LeetCode #49 — Medium

Group Anagrams

Group strings by their anagram equivalence class — using a sorted key and a hash map.

Solve on LeetCode

The Problem

Problem Statement

Given an array of strings strs, group the anagrams together. You can return the answer in any order.

Example 1:

Input: strs = ["eat","tea","tan","ate","nat","bat"]

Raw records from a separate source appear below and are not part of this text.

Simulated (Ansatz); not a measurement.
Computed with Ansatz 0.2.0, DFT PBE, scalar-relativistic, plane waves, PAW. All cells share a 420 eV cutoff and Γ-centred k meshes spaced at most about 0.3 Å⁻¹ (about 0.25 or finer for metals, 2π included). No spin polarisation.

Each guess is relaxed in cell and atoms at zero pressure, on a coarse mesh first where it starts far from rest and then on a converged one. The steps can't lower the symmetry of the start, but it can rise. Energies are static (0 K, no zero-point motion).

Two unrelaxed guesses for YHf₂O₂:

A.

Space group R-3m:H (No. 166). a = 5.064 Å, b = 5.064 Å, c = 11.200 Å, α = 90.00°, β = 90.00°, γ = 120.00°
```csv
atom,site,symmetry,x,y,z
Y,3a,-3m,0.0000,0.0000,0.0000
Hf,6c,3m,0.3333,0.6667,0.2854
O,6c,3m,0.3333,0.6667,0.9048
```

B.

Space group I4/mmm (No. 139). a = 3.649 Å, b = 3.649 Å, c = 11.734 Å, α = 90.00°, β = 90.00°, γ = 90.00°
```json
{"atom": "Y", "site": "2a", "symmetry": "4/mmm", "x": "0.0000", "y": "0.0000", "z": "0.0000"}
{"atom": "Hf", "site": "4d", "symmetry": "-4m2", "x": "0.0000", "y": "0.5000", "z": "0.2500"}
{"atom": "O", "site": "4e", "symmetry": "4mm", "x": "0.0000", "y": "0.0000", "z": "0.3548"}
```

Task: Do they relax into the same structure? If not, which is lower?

Output: [["bat"],["nat","tan"],["ate","eat","tea"]]

Explanation:

There is no string in strs that can be rearranged to form "bat".
The strings "nat" and "tan" are anagrams as they can be rearranged to form each other.
The strings "ate", "eat", and "tea" are anagrams as they can be rearranged to form each other.

Example 2:

Input: strs = [""]

Output: [[""]]

Example 3:

Input: strs = ["a"]

Output: [["a"]]

Constraints:

1 <= strs.length <= 10⁴
0 <= strs[i].length <= 100
strs[i] consists of lowercase English letters.

Step 01

Brute Force — Compare Every Pair

The naive approach: for each pair of strings, check if they're anagrams (same character counts). Group matching strings together.

Pairwise Comparison

For n strings, we'd need to compare every pair — that's O(n^2) comparisons, each taking O(k) time to check character counts.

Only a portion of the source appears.